With mayor gone, El Cajon planning for what’s next

By Karen Pearlman
EL CAJON — El Cajon City Manager Doug Williford and City Attorney Morgan Foley are laying out options for the City Council to decide how to fill the unexpired term of former Mayor Mark Lewis, who resigned Oct. 24 after 15 years in the position.

The council will discuss filling the post at its next meeting, set for 3 p.m. Nov. 12 in City Council chambers. The options include an appointment or a special election.

Lewis stepped down Oct. 24 after disparaging comments he made about a segment of the city’s Chaldean community surfaced in a magazine article and caused an uproar. Since then, City Councilman Bill Wells, the mayor pro tem, has assumed the duties of the mayor’s office.

Williford said the council must make a decision on the matter within 60 days.

Wells earlier had said he would be running for mayor in the regular election in November 2014. If Wells were to be appointed mayor, his council seat would have to be filled. Wells’ council term expires in 2016.

The San Diego County Registrar of Voters estimates the cost of an election for a June 2014 ballot could run anywhere between $15,000 and $40,000. Factors including number of candidates, voting precincts, poll workers and polling places could increase the cost.

Michael Vu, the registrar of voters, said the city of Encinitas paid nearly $350,000 for a stand-alone special election for a proposition in the city last June.

An appointment would be less expensive, but that process has been an issue in the city. Hundreds of residents complained in 2012 about what they perceived as an unfair appointment process after Tony Ambrose was quickly chosen to fill a spot on the council vacated by Jillian Hanson-Cox.

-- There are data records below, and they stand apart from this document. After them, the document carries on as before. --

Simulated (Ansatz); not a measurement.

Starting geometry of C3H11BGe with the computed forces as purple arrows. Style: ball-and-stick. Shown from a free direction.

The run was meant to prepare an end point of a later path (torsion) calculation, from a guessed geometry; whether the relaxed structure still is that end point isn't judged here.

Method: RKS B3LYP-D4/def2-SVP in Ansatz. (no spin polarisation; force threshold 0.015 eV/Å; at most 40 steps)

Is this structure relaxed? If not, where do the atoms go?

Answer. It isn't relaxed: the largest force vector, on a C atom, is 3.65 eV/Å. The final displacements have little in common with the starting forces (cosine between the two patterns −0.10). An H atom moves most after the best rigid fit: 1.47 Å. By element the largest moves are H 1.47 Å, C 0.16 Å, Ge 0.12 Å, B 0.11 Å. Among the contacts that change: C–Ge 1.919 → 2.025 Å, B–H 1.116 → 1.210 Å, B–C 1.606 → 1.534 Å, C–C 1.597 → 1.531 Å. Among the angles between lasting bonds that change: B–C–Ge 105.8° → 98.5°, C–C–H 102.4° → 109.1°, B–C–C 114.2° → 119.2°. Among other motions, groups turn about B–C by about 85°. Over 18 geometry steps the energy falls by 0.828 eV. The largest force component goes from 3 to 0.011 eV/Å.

Hanson-Cox resigned in early March 2012. She pleaded guilty to two felony charges related to embezzling $3.5 million from her employers. Ambrose, then on the Planning Commission, was appointed by a 4-0 council vote three weeks after Hanson-Cox’s resignation.

“If the council decides to do an appointment, I’m going to insist that we have applications,” said City Councilman Gary Kendrick, whose council term expires next year.

In 2002, the last time the city held a special election, Kendrick beat out 12 others to take Todd Keegan’s place. Keegan left abruptly in August 2001 with about 14 months left in his term.

Mayoral hopeful Todd Moore, who lost to Lewis in the 2010 election — Lewis had 8,206 votes to Moore’s 6,504 — said he is “definitely considering” running for mayor in 2014.

“I do not feel that an appointment is the right way, but I never have,” Moore said. “That being said, look at the cost for the city. Thousands of dollars. It may be the most reasonable path, at least for the time being.”

Other possible mayoral and/or City Council candidates include Ben Kalasho, who almost unseated longtime Councilman Bob McClellan last election, and Duane Swainston, who has run unsuccessfully run for a City Council seat two times.

“The next month should get interesting for El Cajon politics,” Swainston said.

Bob Clark, a 19-year resident of El Cajon who regularly attends City Council meetings, believes the city should hold “an emergency council meeting, town hall meeting or workshop before the Nov. 12 meeting to get (community) input about the process for selecting a new mayor.”